Bug moving on number line in random directions A bug at the origin moves on the number line either left or right $u$ units every second, where $u$ is am arbitrary real between -1 and 1. For example, the bug could go from 0 to -0.4 in one second, then -0.4 to 0.3 in the next second, etc.. How long (in seconds) do you expect the bug to take before it is more than or at least a distance 1 from the origin (i.e. its position is less than or equal -1 or greater than equal to 1)?
EDIT #1: I tried representing the expected value as a function of the position it is currently at, but couldn't get any further
EDIT #2: I ran a computer simulation for about 100 million trials and got an answer of around $5.36457$, similar to @DreiCleaner .
@Mike Earnest had a promising approach expanding on my [EDIT #1].
His appraoch:
Let $f(x)$ be the expected value of remaining steps if you are currently at position $x$. Then it can be shown that $f(x)=1+\frac12\int_{\max(x-1,-1)}^{\min(x+1,1)} f(t)\,dt$.
I do not see why this is true yet.
 A: OK, here is what I have so far; I think this leads to a solution, but there is just some messy algebra near the end that I cannot bring myself to attempt.

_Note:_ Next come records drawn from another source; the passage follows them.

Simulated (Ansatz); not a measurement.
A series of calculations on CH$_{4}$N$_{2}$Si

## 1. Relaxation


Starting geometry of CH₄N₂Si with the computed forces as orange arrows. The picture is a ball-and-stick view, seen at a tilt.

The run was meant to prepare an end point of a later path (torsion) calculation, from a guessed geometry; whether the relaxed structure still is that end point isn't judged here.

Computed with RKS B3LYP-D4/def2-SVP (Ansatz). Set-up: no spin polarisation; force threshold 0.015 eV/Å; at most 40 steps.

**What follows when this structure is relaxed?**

As I mentioned in my comment, and you stated in your post, letting $f(x)$ be the expected number of steps starting, then for $x>0$, we have
$$
f(x)=1+\frac12\int_{x-1}^1f(t)\,dt\tag{1}
$$
Differentiating both sides with respect to $x$, you get
$$
f'(x)=-\frac12f(x-1)=-\frac12 f(1-x)\tag2
$$
where the last step follows since $f$ is an even function. Differentiating $(2)$ again, you get $f''(x)=\frac12f'(1-x)$, which combined with $(2)$ shows that
$$
f''(x)=-\frac14 f(x),\qquad 0<x<1\tag3
$$
Now, $(3)$ implies that
$$
f(x)=A\cos(x/2)+B\sin(x/2),\qquad 0<x<1
$$
for some constants $A$ and $B$. Note that this expression is only valid on the positive half of the domain, $0<x<1$. To extend this to the entire domain, you would use the fact that $f$ is even to write
$$
f(x)=A\cos(x/2)+B\sin (|x|/2)\tag 4
$$
All that remains is to determine the constants $A$ and $B$. This should be doable by substituting $(4)$ into $(1)$.
A: I think Mike Earnest has already made a great answer, so I'll just finish up the tedious bits of finding the constants $A$ and $B$ of their answer, and I'll use their notation. I just plug in $f(x) = A\cos(x/2) + B\sin(|x|/2)$ into the integral equation
$$
f(x) = 1+\frac12 \int_{\max\{x-1, -1\}}^{\min\{x+1, 1\}} f(t) dt
$$
with my two favourite values of $x\in[-1,1]$, as long as they're not $\pm$ the same value because of the symmetry. Let's do $x=0$ and $x=1$ (or rather, we can take the limit as $x\to 1^-$). This gives the equations
$$
A = 1 + 2 A \sin(1/2) - 2B\cos(1/2) + 2B
$$
$$
A\cos(1/2) + B\sin(1/2) = 1 + B + A\sin(1/2) - B\cos(1/2)
$$
which are just linear equations in $A$ and $B$. The solution is:
$$
A = \frac{\sin(\frac12) - \cos(\frac12) + 1}{\sin(\frac12) + 3\cos(\frac12) - 3}
= 1 + \frac{4}{\cot(\frac14) - 3}
\approx 5.365299791
$$
$$
B = \frac{-\sin(\frac12) - \cos(\frac12) + 1}{\sin(\frac12) + 3\cos(\frac12) - 3}
= -1 - \frac{2}{\cot(\frac14) - 3}
\approx -3.182649895
$$
In particular,
$$
f(0) = A \approx 5.365300
$$
which matches the simulations :-)
For completion, below is the graph of $f$. I note the non-smoothness at the origin. Also the limit at $x\to \pm1$ might be of interest; it turns out to be
$$
A\cos(1/2) + B\sin(1/2) = 1+ \frac{2}{\cot(\frac14) - 3} \approx 3.182649894
$$
which apparently is just $-B$! I'm sure that makes sense somehow.